AWS ParallelCluster Troubleshooting - AWS ParallelCluster

AWS ParallelCluster Troubleshooting

The AWS ParallelCluster community maintains a Wiki with many troubleshooting tips at the aws-parallelcluster wiki.

Failure submitting AWS Batch multi-node parallel jobs

If you have problems submitting multi-node parallel jobs when using AWS Batch as the job scheduler,we recommend that you upgrade to AWS ParallelCluster 2.5.0. If that is not feasible, you can use a workaround. For information, see Self patch a Cluster Used for Submitting Multi node Parallel Jobs through AWS Batch.

Placement Groups and Instance Launch Issues

To get the lowest inter-node latency, we recommend that you use a placement group. A placement group guarantees that your instances are on the same networking backbone. If not enough instances are available when the request is made, an InsufficientInstanceCapacity error is returned. To reduce the possibility of receiving an InsufficientInstanceCapacity error when using cluster placement groups, set the placement_group parameter to DYNAMIC and set the placement parameter to compute.

If a high performance shared filesystem is needed, consider using Amazon FSx for Lustre.

If the master node must be in the placement group, use the same instance type and subnet for both the master and compute nodes. In other words, the compute_instance_type parameter has the same value as the master_instance_type parameter, the placement parameter is set to cluster, and the compute_subnet_id parameter is not specified. This means that the value of the master_subnet_id parameter is used for the compute nodes.

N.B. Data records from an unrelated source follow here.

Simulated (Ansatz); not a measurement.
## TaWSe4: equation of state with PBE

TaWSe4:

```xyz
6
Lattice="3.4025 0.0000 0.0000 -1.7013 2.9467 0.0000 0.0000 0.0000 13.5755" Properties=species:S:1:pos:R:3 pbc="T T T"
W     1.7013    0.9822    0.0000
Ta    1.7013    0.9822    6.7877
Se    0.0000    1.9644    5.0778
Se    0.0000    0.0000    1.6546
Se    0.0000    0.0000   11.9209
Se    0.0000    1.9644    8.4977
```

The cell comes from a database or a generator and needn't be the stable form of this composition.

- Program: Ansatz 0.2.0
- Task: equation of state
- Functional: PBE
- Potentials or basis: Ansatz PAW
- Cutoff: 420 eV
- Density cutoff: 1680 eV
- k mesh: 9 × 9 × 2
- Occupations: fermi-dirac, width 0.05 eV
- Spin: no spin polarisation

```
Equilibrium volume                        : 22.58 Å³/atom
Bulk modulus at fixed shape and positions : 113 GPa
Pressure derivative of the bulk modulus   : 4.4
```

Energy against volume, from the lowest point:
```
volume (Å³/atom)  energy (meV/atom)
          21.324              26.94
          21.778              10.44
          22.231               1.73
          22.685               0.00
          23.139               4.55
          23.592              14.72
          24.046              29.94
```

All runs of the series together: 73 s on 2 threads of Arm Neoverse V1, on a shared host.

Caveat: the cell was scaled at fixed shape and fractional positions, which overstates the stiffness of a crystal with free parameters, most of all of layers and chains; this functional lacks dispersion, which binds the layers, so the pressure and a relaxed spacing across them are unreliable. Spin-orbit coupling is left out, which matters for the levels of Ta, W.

For more information, see Troubleshooting Instance Launch issues and Placement Groups Roles and Limitations in the Amazon EC2 User Guide for Linux Instances

Directories that cannot be replaced

The following directories are shared between the nodes and cannot be replaced.

/home

This includes the default user home folder (/home/ec2_user on Amazon Linux, /home/centos on CentOS , and /home/ubuntu on Ubuntu .)

/opt/intel

This includes Intel MPI, Intel Parallel Studio, and related files.

/opt/sge

This includes Son of Grid Engine and related files. (Conditional, only if scheduler = sge.)

/opt/slurm

This includes Slurm Workload Manager and related files. (Conditional, only if scheduler = slurm.)

/opt/torque

This includes Torque Resource Manager and related files. (Conditional, only if scheduler = torque.)

NICE DCV troubleshooting

The logs for NICE DCV are written to files in the /var/log/dcv/ directory. Reviewing these logs can help to troubleshoot problems.

The instance type should have at least 1.7 GiB of RAM to run NICE DCV. Nano and micro instance types do not have enough memory to run NICE DCV.